A subscriber asked for verification of the finding in “Is Buying Stocks at an All-Time High a Good Idea?” that it is not only a good idea, but a great one, including comparison to a moving average crossover rule. To investigate, we use the S&P 500 Index as a proxy for the U.S. stock market and test a strategy that holds SPDR S&P 500 (SPY) when the S&P 500 Index stands at an all-time high at the end of last month and otherwise holds Vanguard Long-Term Treasury Fund Investor Shares (VUSTX). We compare results to buying and holding SPY, buying and holding VUSTX, and holding SPY (VUSTX) when the S&P 500 Index is above (below) its 10-month simple moving average (SMA10) at the end of last month. We assume 0.1% switching frictions. We compute average net monthly return, standard deviation of monthly returns, net monthly Sharpe ratio (with monthly T-bill yield as the risk-free rate), net compound annual growth rate (CAGR) and maximum drawdown (MaxDD) as key strategy performance metrics. We calculate the number of switches for each scenario to indicate sensitivities to switching frictions and taxes. Using monthly closes for the S&P 500 Index, SPY and VUSTX during January 1993 (inception of SPY) through October 2019, we find that:

The following chart compares net cumulative values of $1 initial investments in each of:

  1. SPY – buy and hold SPY.
  2. VUSTX – buy and hold VUSTX.
  3. All-time High – as specified above.
  4. SMA10 – as specified above.
  5. 60-40 – each month allocates 60% to SPY and 40% to VUSTX (added after seeing results for All-time High, with monthly frictions set at 0.1% of fraction traded).

Notable findings are:

  • SMA10 dominates over the full sample period.
  • All-time High is somewhat like 60-40, with both smoothing the performance of SPY.
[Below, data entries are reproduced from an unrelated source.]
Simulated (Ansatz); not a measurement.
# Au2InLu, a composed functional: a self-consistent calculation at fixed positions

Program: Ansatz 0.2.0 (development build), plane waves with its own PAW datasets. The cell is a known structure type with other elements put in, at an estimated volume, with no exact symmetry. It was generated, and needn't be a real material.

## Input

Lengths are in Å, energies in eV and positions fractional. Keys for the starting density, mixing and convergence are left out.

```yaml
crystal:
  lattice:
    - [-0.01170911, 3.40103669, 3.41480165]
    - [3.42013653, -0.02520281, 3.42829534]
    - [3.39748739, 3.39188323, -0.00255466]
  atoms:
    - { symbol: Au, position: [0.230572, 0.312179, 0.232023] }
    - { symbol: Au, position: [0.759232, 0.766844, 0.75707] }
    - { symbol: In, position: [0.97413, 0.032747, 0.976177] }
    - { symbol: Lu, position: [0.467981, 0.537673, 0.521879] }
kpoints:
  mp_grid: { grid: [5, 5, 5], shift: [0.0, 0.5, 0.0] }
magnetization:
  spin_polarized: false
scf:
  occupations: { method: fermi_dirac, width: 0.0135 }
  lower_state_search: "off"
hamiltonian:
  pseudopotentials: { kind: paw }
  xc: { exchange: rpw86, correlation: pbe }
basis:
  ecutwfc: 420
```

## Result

For perspective, we look at performance statistics.

The following table summarizes key net performance statistics for the same five alternatives. Results confirm the superiority of SMA10. The 320 switches for 60-40 apply only to small fractions of overall holdings. Other notable points are:

  • All-time High is in SPY only 27% of the time.
  • 60-40 mostly beats All-time High, except the latter has a materially shallower MaxDD.

In summary, evidence since inception of SPY does not support belief that the All-time High strategy as applied to the S&P 500 Index is a great strategy.

Cautions regarding findings include:

  • Results are likely sensitive to the sample period used.
  • The approach ignores delays in trading mutual funds such as VUSTX.
  • The approach to modeling monthly trading frictions for 60-40 likely errs to the advantage of this strategy. However, 60-40 net performance is not very sensitive to the assumed level of trading frictions.